When I was in the third grade I started wearing my brother’s clothes. I would sneak them out of the laundry room before they made it upstairs and zip out the door before he could see me in them. My favorites were the jeans and the Hawaiian shirts that swallowed my figure and washed away any inkling of femininity an 8-year-old could carry.
I idolized my older brother growing up. My sister was six years older than me and hardly gave me the time of day but my brother was my best friend. Maybe not my best friend, but definitely my muse. I endured hours of televised sports just so I could sit next to him. I wandered over to the park next to our house when I knew he would be playing football with his friends and sat on the sidelines and watched. Once he mocked me for playing with Barbies so I watched as he took a bat to them in our backyard, scattering their plastic arms and legs all around the bushes and trees — a blonde head that had endured one too many haircuts among the honeydew, a naked torso in the ivy.

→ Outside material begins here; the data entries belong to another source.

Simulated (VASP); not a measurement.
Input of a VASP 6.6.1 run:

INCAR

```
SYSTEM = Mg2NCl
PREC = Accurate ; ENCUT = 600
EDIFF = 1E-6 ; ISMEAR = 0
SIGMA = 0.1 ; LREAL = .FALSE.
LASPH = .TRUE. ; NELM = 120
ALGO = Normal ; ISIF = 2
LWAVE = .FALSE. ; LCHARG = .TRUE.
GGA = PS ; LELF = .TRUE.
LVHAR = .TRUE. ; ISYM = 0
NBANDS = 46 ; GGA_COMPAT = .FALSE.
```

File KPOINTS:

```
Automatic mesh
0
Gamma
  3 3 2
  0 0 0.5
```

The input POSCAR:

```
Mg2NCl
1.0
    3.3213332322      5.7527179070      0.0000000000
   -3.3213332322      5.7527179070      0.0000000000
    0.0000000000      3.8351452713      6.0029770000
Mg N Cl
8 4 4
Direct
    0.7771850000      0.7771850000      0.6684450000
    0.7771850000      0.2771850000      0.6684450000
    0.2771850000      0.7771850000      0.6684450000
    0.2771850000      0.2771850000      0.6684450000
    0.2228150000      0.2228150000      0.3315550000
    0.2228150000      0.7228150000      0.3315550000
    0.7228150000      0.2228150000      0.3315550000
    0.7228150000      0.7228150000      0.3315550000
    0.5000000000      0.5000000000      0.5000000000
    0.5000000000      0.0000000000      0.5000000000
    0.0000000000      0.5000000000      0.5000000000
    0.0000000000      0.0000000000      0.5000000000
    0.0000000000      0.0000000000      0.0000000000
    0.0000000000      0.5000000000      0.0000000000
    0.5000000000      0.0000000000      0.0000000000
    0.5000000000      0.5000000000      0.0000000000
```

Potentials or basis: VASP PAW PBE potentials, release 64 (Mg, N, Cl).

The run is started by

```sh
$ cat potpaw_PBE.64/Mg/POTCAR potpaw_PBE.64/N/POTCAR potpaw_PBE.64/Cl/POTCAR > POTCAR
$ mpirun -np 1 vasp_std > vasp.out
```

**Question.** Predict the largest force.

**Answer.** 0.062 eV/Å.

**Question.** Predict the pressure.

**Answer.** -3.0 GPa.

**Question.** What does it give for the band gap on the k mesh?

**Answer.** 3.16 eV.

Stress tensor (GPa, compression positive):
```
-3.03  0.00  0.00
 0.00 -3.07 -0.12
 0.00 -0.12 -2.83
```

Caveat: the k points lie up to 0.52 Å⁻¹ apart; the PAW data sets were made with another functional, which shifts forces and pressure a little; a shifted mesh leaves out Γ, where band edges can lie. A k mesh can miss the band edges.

But my brother was always small and skinny and even though he was four years older than me, as I aged and grew hips and breasts the clothes started fitting me less well. I was suddenly out of luck. When I was younger my mom would always be dragging me to thrift stores and at the time this felt like my ultimate shame. I slunk around them quietly filling up my mom’s cart, in fear that someone from school would see me, point a finger and scream out in horror. I filled the cart with oversized sweatshirts, ill-fitting jeans with no pockets and those plaid Bermudas 2009 was rife with.
In those Goodwill trips I found five years worth of clothes to cover up. Each day I wore a pair of jeans with knockoff Converse and a T-shirt from a soccer tournament. I remember when I wanted to look my best I would wear a teal shirt my mom gave me from a science fair because I felt it was an especially radiant color on me.
I grew up in a family that didn’t really do femininity in any of the traditional ways. I never shopped in retail stores, I didn’t get my nails done until my senior prom, I never talked to my mom about my period or getting a bra or shaving and felt myself stumbling through those things for the most part on my own. My mom stuck to basic clothes she bought from Goodwill and my older sister mostly stuck to her room with the doors closed. As I tried to step carefully in the footsteps of all my family members I found myself overextending.
As I moved into high school, the character of my closet began to evolve. I was soon the only kid left living alone with my parents and without any hand-me-downs or shared closet space. I found through my clothes a space to find a new type of identity. My closet soon filled with big patterned sweaters and patchwork jackets, floral vests and graphic tees promoting Ricky Martin or the Rainforest Cafe. And while the diversity of my clothes continued to grow, one thing did not — their location, deep inside my drawers. But the thing about thrift stores is that they left space for this. I could spend $6 on a patchwork jacket from Salvation Army and not feel bad if I let it sit in my closet until I was brave enough to pull it out. At Goodwill, I started pulling from the racks bright things, tight things and oh-so-much menswear.
But I still don’t have it figured out. I have days I leave the house feeling great before catching a glimpse of my reflection in a coffee shop window and regretting all the choices I have made that led me to that moment. Some days I still think I would look best in my teal science fair tee. Some days I need to whack a Barbie with a baseball bat, pick up the plastic pieces and rebuild something that looks more like me. What I hope the clothes I wear say to those who see them is not that I am put together or mature or even fashionable, but that I am someone who is OK with being seen.